The U.S. Supreme Court will hear arguments today in a case that could determine the fate of the $8 billion Atlantic Coast Pipeline that Dominion and Duke Energy are planning to build to transport natural gas 600 miles from West Virginia, through Virginia and into North Carolina.
The project, which has been hotly opposed by environmental and local groups since its inception, has been repeatedly hamstrung by legal challenges and the loss of eight of the permits needed for its construction.
Most recently, the U.S. Court of Appeals for the 4th Circuit in Richmond stripped the project of its state permit to build a compressor station in the historic freedmen’s community of Union Hill in Buckingham County on the grounds that Virginia officials had failed to consider all best available technology and had not adequately evaluated the facility’s environmental justice impacts.

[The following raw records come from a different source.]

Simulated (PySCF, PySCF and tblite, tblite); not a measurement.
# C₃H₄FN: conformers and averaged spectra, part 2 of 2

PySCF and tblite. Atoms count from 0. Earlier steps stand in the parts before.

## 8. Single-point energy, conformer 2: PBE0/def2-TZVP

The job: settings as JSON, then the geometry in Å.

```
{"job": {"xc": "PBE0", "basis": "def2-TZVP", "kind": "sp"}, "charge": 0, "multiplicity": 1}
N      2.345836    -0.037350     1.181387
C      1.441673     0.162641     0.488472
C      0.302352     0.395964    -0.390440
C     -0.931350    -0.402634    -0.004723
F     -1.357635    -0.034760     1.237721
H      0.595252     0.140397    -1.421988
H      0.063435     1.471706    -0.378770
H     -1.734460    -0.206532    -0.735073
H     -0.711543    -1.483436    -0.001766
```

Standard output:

The challenge the Supreme Court will take up Monday concerns another 4th Circuit decision, this one from December 2018, to overturn a U.S. Forest Service permit granting the pipeline a right of way on federal lands to cross beneath the Appalachian Trail.

The Southern Environmental Law Center, which is representing five Virginia conservation groups in the consolidated case, has argued that the Forest Service did not have the authority to grant such a permit and that the pipeline is unnecessary as a result of shifts away from natural gas toward greater renewable use.
“Congress designated the Appalachian National Scenic Trail as a National Scenic Trail administered by the secretary of the Interior, who delegated that duty to NPS,” the 4th Circuit order says. “Accordingly, the ANST is land in the National Park System.”
Dominion Energy, the lead partner in the pipeline, says that the 4th Circuit decision “ignores key provisions in several statutes, contradicts the longstanding views of every agency involved and converts a special rule about National Park Service lands into an impregnable barrier dividing energy sources west of the [Appalachian] Trail from consumers east of the Trail.”
The Supreme Court’s decision to take up the case was seen by many watchers as an early victory for the Atlantic Coast Pipeline, whose backers were joined in their appeal of the 4th Circuit ruling by the Trump administration.
In a fourth-quarter earnings call Feb. 11, Dominion chairman, president and CEO Tom Farrell said the company remains “optimistic” that the Supreme Court will reverse the lower court’s decision.
Further underscoring that confidence was the company’s announcement that it had acquired the 5 percent stake in the pipeline previously owned by Southern Company, giving Dominion 53 percent ownership of the project.
Virginia Attorney General Mark Herring in January filed an amicus brief with the Supreme Court defending the 4th Circuit’s ruling.
“Virginia and other states have to be able to rely on federal agencies to properly do their jobs when considering permits for this kind of major project because their approval has a huge impact on whether a project is actually built,” wrote Herring. “In this case, the U.S. Forest Service completely failed to protect Virginia’s natural resources when issuing its permit. I hope the Supreme Court will send a clear message that these federal agencies cannot cut corners or rubberstamp projects.”
More than 50 percent of the pipeline will lie in Virginia. No decision is expected from the court until the spring.